Now you are relapsing into fencing with Me on “the problem of pain.”  Just listen.  You will never learn from fencing.

 

“It’s a mistake to try to control God . . .”

My first impressions of the ancient Egyptians were formed in Sunday School, put to music by gospels such as “Go Down Moses,” and brought to the silver screen by Cecil B. DeMille.  It was not a pretty picture—false gods, harsh rulers, fake magicians, and slave-drivers wielding the lash.  Egypt was on the wrong side of everything.

But now I was told that God was sending divine messages to every culture.  So I had to look at the land of the pharaohs through different eyes, Egyptian eyes.

Written in hieroglyphs that were already old when Sumerian cuneiform was young, the Pyramid texts date back almost five thousand years.  Chiseled into the walls of the dark corridors beneath these monumental tombs, these texts provide the deceased Pharaoh with the keys to a successful afterlife:  how to overcome each obstacle on the way to the divine realm and what words to speak to the guardians who block the way.  One strategy was to enter the cyclical course of the cosmos and accompany the sun god in the barque that transverses the sky each day.  The deceased king went so far, according to one inscription, as to kick the sun god overboard to make room for himself in the divine barque.

The complex mythology of the Egyptians far surpassed the simple piety of preliterate polytheism.  But, however complex, these greedy efforts to compel or trick the divine powers seem spiritually retrograde compared to the sensitive cave paintings and the humble peasant honoring a stream with a pile of stones.

“Isn’t that right, Lord?”

Yes, it is a fundamental mistake of man to try to control God rather than the other way around.  Do not exaggerate it.  It is no different from (no worse than) trying to bribe the king’s mistress or learn the password that goes you through the palace gates, but it is not high spirituality, and in fact is not really a kind of spirituality at all.

“It is a mistake of man to try to control God rather than the other way around.”

My first impressions of the ancient Egyptians were formed in Sunday School, put to music by gospels such as “Go Down Moses,” and brought to the silver screen by Cecil B. DeMille.  It was not a pretty picture—false gods, harsh rulers, fake magicians, and slave-drivers wielding the lash.  Egypt was on the wrong side of everything.

But now I was told that God was sending divine messages to every culture.  So I had to look at the land of the pharaohs through different eyes, Egyptian eyes.

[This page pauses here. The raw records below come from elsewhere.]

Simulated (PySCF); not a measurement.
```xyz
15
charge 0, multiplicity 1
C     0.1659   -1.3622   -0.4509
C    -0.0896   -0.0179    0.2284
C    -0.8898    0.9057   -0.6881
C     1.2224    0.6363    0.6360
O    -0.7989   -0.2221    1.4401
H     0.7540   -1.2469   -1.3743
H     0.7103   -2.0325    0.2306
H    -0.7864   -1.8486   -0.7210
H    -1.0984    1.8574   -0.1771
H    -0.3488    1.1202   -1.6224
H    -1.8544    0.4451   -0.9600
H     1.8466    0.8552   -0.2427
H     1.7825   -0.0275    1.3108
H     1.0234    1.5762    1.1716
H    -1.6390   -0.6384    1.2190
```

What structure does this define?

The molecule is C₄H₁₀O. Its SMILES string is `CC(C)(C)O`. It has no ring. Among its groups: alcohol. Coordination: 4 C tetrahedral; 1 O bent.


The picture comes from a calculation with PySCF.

Written in hieroglyphs that were already old when Sumerian cuneiform was young, the Pyramid texts date back almost five thousand years.  Chiseled into the walls of the dark corridors beneath these monumental tombs, these texts provide the deceased Pharaoh with the keys to a successful afterlife:  how to overcome each obstacle on the way to the divine realm and what words to speak to the guardians who block the way.  One strategy was to enter the cyclical course of the cosmos and accompany the sun god in the barque that transverses the sky each day.  The deceased king went so far, according to one inscription, as to kick the sun god overboard to make room for himself in the divine barque.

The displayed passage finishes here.